India may soon open to some of the world's most recognisable multi-brand retailers, the country's commerce minister, Anand Sharma, stated at the annual gathering of political leaders in Davos, Switzerland, in January.

In a meeting that was attended by senior officials from US supermarket giant Wal-Mart and Metro, Germany's largest retailer, Mr Sharma said that the Indian government is currently working towards allowing multi-brand retail companies to do business in the country, which has an estimated retail market value of $450bn.


In December 2011, the Indian government suspended reforms to allow foreign companies to set up stores in the country. One month later, single-brand foreign retailers gained unrestricted access to the Indian retail market, as long as 30% of their goods were sourced locally. A further opening of these restrictions to foreign retailers will depend on an agreement being reached between partners within the United Progressive Alliance government and the opposition.

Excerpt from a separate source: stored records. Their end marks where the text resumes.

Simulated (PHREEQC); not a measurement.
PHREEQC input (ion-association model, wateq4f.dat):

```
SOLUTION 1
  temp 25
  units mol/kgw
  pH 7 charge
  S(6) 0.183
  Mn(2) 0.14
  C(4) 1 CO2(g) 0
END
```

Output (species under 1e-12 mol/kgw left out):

Meanwhile, also at the Davos event, global advisory firm Ernst & Young launched its Doing Business in India report. According to the report, the coming years will be marked by an increase in inward FDI projects in India. The size of India's market and its growing middle class will offset obstacles such as inadequate infrastructure and lack of governance, the report added.

Among the fastest growing sectors in India in 2011, in terms of new foreign ventures, are automotives, software and IT, and life sciences. However, despite a positive overall trend in the country's FDI environment, the number of new ventures in India's retail and infrastructure sectors has been in decline, a trend the changing of the retail investment rules in the country could go some way to reversing.